7.2. The Client shall not be entitled to cancel these T&C’s by virtue of any breach by the Company unless it is a breach of a material term hereof and the Company has failed to rectify such breach within 21 (twenty-one) days after receiving written notice from the Client requiring it to do so.
7.3. A certificate signed by any director, manager, or authorised representative of the Company, showing the amount due and owing by the Client at any given time, shall be prima facie evidence of the amount due by the Client and such certificate shall be sufficient for purposes of judgment, provisional sentence or other legal proceedings.

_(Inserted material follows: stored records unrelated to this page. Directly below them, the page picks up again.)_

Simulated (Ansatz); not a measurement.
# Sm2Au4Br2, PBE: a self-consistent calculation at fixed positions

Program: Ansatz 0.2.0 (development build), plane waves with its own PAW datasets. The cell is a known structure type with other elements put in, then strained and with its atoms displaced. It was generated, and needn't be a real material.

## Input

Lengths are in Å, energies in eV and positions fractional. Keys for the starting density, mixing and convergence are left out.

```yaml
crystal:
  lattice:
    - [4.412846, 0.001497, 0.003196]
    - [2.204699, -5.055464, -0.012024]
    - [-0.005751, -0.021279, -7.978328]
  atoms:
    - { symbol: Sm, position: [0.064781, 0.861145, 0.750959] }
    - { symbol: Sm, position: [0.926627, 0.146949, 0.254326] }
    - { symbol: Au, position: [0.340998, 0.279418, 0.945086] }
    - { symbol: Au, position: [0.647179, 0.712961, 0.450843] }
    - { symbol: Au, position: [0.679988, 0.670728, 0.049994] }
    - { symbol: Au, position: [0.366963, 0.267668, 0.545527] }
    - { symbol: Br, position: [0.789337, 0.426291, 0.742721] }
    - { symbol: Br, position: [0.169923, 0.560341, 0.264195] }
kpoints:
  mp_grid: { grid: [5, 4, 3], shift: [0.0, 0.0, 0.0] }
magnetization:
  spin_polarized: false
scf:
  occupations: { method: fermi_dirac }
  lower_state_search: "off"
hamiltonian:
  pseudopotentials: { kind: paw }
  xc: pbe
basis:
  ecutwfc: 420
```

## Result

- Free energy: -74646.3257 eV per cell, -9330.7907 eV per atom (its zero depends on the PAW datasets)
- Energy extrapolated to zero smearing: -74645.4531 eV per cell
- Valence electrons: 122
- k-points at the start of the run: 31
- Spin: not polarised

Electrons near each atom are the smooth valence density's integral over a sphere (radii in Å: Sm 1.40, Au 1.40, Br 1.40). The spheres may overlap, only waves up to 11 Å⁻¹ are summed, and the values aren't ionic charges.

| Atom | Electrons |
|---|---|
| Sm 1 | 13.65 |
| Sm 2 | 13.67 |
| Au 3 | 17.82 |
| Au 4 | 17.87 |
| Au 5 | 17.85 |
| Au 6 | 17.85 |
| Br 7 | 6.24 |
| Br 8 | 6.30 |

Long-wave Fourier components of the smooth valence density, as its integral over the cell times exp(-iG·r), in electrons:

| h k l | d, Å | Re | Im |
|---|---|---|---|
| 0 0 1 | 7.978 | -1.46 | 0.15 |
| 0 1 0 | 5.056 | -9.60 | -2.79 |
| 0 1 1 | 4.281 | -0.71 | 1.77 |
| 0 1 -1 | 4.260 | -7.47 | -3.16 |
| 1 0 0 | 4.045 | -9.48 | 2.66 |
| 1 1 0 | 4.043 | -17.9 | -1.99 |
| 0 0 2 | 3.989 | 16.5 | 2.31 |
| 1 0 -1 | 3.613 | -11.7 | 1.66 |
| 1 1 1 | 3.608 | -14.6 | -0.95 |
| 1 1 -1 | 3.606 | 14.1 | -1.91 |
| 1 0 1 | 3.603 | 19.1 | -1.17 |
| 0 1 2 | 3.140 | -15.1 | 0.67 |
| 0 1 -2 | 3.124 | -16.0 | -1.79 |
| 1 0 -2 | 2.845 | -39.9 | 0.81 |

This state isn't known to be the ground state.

7.4. Any printout of computer evidence tendered by any party shall be admissible evidence and no party shall object to the admissibility of such evidence purely on grounds that such evidence is computer evidence.
8. FORCE MAJEURE
8.1. No party is liable for any failure to perform its obligations under these T&C’s if the failure or delay is due to anything beyond that party’s reasonable control, including but not limited to the events listed in clause 8.2. If that failure occurs, the affected party may immediately suspend performance or terminate these T&C’s with immediate effect by giving notice to the other party. This clause does not apply to any obligation to pay any outstanding amount in accordance with these T&C’s.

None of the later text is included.